The opportunity for a bold move towards containing global warming was spotted some time ago. Prominent economists, including Kemal Derviş, Jeffrey Sachs and Larry Summers, are now making the case for shifting from a world of high net subsidies to producers and consumers of fossil fuels to one in which they pay for some of the damage their greenhouse gas emissions cause. Martin Wolf states the policy challenge succinctly: ‘Falling oil prices threaten to make economies more carbon intensive and less energy efficient. But they also give an opportunity to raise taxes on oil or at least cut wasteful subsidies to consumption permanently.’

Then he warns that while ‘any sensible government would seize’ this opportunity, ‘the supply of such governments is rather small’.

The prospects for good decisions can be improved if some governments set positive examples. Asia is most likely to show leadership in taking advantage of the opportunity created by lower fossil fuel prices. Indonesia has already taken a welcome lead. President Joko Widodo (Jokowi) promised to contain spending on a petrol subsidy before he was elected and has moved decisively to get rid of it — as soon as that could be done without raising prices at petrol pumps.

All governments can implement policies to achieve a combination of discouraging emissions, raising net revenue and still allowing some net gains to fossil fuel users. India and Malaysia have already acted to reduce fuel subsidies.

Encouraged by Indonesia’s bold decision, China and Korea may implement their planned national emissions trading systems promptly — launching them with a carbon price that provides a substantial incentive to move away from reliance on energy generated from fossil fuels.

Their leadership would help the EU to overcome political resistance to repairing their emissions trading system. The EU has so far failed to impose more than a token cost on polluters. In the foreseeable future, the US Congress will refuse to accept the excellent advice of Larry Summers. But individual US states now have an opportunity to step up their initiatives to curb emissions and their individual initiatives to set a carbon price.
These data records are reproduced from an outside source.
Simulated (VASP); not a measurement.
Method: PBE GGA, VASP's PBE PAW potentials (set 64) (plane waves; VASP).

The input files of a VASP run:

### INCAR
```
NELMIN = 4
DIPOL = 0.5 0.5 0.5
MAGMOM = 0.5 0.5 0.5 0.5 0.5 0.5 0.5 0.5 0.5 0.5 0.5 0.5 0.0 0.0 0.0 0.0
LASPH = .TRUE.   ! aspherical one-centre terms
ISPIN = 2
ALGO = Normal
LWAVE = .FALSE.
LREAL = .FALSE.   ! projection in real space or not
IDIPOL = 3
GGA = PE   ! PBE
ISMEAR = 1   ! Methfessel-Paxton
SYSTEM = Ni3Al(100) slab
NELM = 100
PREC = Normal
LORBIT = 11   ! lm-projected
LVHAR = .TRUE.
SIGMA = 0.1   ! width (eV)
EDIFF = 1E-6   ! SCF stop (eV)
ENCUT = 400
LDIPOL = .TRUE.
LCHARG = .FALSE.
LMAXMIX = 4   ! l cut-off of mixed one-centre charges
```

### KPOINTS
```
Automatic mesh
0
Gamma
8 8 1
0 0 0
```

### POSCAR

Since the Cancun UNFCCC meeting on climate change, there has been a welcome trend of many economies setting worthwhile commitments to cut their own emissions and being willing to accept peer pressure to take these commitments seriously. Current unilateral commitments, however, fall well short of what is needed to contain global warming to no more than two degrees Celsius.

Right now global leaders have an opportunity to do more, at a potentially low political cost. Accelerating concerted unilateral decision-making to limit greenhouse gas emissions to meet the two-degree target has become a realistic ambition for 2015. The next meeting of G20 finance ministers could focus all major emitters of greenhouse gases on this opportunity.

If a critical mass of major emitters can set the necessary positive examples then world leaders should be able to announce a shared commitment to strong market signals at the Paris summit on climate change. Setting appropriate carbon prices on the way to a global emissions trading system is a far more realistic objective than another futile attempt to negotiate a binding international treaty.

It is a pity that the current Australian government and the US Congress will oppose a market-oriented strategy to contain climate change. But if the governments of some American states are willing to lead by example, President Obama could support presidents Xi Jinping and Jokowi to help create a consensus that leads to a successful Paris conference.

Andrew Elek is Research Associate at the Crawford School of Public Policy, the Australian National University.

3 responses to “Falling fossil fuel prices create a climate change opportunity”

  1. Andrew, I agree with you when you said…”Setting appropriate carbon prices on the way to a global emissions trading system is a far more realistic objective than another futile attempt to negotiate a binding international treaty”.

    But the most effective carbon price will only be provided when the global fossil fuels combustion demands meet the carbon budget that achieves 2C.

    I hope you go further and discuss how a global emission trading system can be established. My proposal for such global ETS system is here for your consideration…

    I look forward to having communications through e-mail…(my address is [email protected])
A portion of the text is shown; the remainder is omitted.